Friday, December 24, 2010

Where the Love-light Gleams


I'll be home for Christmas;
You can count on me
Please have snow and mistletoe
And presents on the tree.

Christmas Eve will find me
Where the love-light gleams.
I'll be home for Christmas
If only in my dreams.


As I have averred many times in this and other public spaces, I am atheist, but I was baptized and raised Catholic. Though I no longer care for the "reason" for the season, I have a whole childhood's worth of Christmas memories and that magical feeling brought on by the belief that a jolly, fat, bearded man in a bright red suit was going to come down our chimney — and somehow extract himself from our furnace — and spray toys all around our living room without making the slightest of sounds. As I grew older and came to my understanding of things, Christmas became, for me, all about our family being together, feasting on things we feasted on only at that time of year, and everyone staying over and awake until the wee hours, talking, snacking, joking, and playing.

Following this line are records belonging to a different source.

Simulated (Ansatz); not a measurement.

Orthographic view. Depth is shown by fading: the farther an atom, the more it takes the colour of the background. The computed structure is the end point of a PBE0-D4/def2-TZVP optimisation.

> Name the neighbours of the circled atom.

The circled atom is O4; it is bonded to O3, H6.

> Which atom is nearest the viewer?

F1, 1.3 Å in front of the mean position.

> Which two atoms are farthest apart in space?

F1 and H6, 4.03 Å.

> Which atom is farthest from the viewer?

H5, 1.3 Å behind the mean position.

At age 19 I spent my first Christmas in the United States Air Force, my first Christmas Eve away from home. I was in the third week of basic training. It was the worst night of my life to that point, and the special, "holiday liberty" call home certainly didn't make anything better.

It wasn't until much more recently — since our nation sent troops to the Middle East to fight the difficult wars of my generation — that the weight of the words to the song above hit me fully.

It takes knowing of the time that the song was originally written for one to understand why it was written, as it is told from the point of view of a soldier fighting overseas in World War II, and longing to be home among everything and everyone that made Christmas memories. At first it sounds like a promise, but we then realize it's only an ironic, lonesome, heart-felt, homesick wish. I can only imagine the tears the song evoked in the 1940s, in soldiers, sailors, airmen, and Marines, and their families back home.

It was years ago that I suddenly understood the meaning of the song, that I realized I had lived it in my own way. Now when I hear it played, I can feel the heartache of every military member, every military mom and dad and younger sibling, every child or parent far-removed from family, from home, for any reason.

Then that final line brings to me the sad reality of circumstance. And to tears.

Merry Christmas, everyone, whatever those words mean to you. May you be with everyone you wish to be with, no dreaming necessary.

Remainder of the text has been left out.